That’s the message from UN World Meteorological Organization (WMO), which said on Wednesday that for the calendar year to date, the global mean temperature is the highest ever recorded, 1.43 degrees Celsius above pre-industrial levels, and sea ice in the Antarctic remains at record low levels.

WMO expects the warming El Niño climate pattern to last at least until April 2024, contributing to a further spike in temperatures.

Head of WMO, Petteri Taalas, said that as El Niño’s impacts on global temperature typically play out in the year after its development, next year “may be even warmer”.

He warned that extreme weather events such as heatwaves, drought, wildfires, heavy rain and floods will be worse in some regions.

Last month smashed through the previous October temperature record, from 2019, by a massive margin, the EU’s Copernicus Climate Change Service (C3S) said.

While El Niño occurs naturally, it takes place in the context of climate change fuelled by “increasing concentrations of heat-trapping greenhouse gases from human activities,” Prof. Taalas stressed.

“The record was broken by 0.4 degrees Celsius, which is a huge margin,” said C3S Deputy Director Samantha Burgess, who described the October temperature anomaly as “very extreme.”

The heat is a result of continued greenhouse gas emissions from human activity, combined with the emergence this year of the El Nino weather pattern, which warms the surface waters in the eastern Pacific Ocean.

Globally, the average surface air temperature in October was 1.7 degrees Celsius warmer than the same month in 1850-1900, which Copernicus defines as the pre-industrial period.

The record-breaking October means 2023 is now “virtually certain” to be the warmest year recorded, C3S said in a statement. The previous record was 2016, another El Nino year.

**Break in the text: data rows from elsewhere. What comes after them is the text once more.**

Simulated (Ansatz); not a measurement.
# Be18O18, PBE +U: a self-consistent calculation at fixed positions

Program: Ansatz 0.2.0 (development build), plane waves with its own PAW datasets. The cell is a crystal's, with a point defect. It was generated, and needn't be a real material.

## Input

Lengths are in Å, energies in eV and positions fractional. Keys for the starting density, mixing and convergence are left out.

Copernicus’ dataset goes back to 1940. “When we combine our data with the IPCC, then we can say that this is the warmest year for the last 125,000 years,” Burgess said.

The longer-term data from the U.N. climate science panel IPCC includes readings from sources such as ice cores, tree rings and coral deposits.

The only other time before October a month breached the temperature record by such a large margin was in September 2023.

“September really, really surprised us. So after last month, it’s hard to determine whether we’re in a new climate state. But now records keep tumbling and they’re surprising me less than they did a month ago,” Burgess said.

Michael Mann, a climate scientist at University of Pennsylvania, told Reuters: “Most El Nino years are now record-breakers, because the extra global warmth of El Nino adds to the steady ramp of human-caused warming.”

Climate change is fueling increasingly destructive extremes. This year, that included floods that killed thousands of people in Libya, severe heatwaves in South America, and Canada’s worst wildfire season on record.

“We must not let the devastating floods, wildfires, storms, and heatwaves seen this year become the new normal,” said Piers Forster, climate scientist at University of Leeds.

“By rapidly reducing greenhouse gas emissions over the next decade, we can halve the rate of warming,” he added.

Despite countries setting increasingly ambitious targets to gradually cut emissions, so far that has not happened. Global CO2 emissions hit a record high in 2022.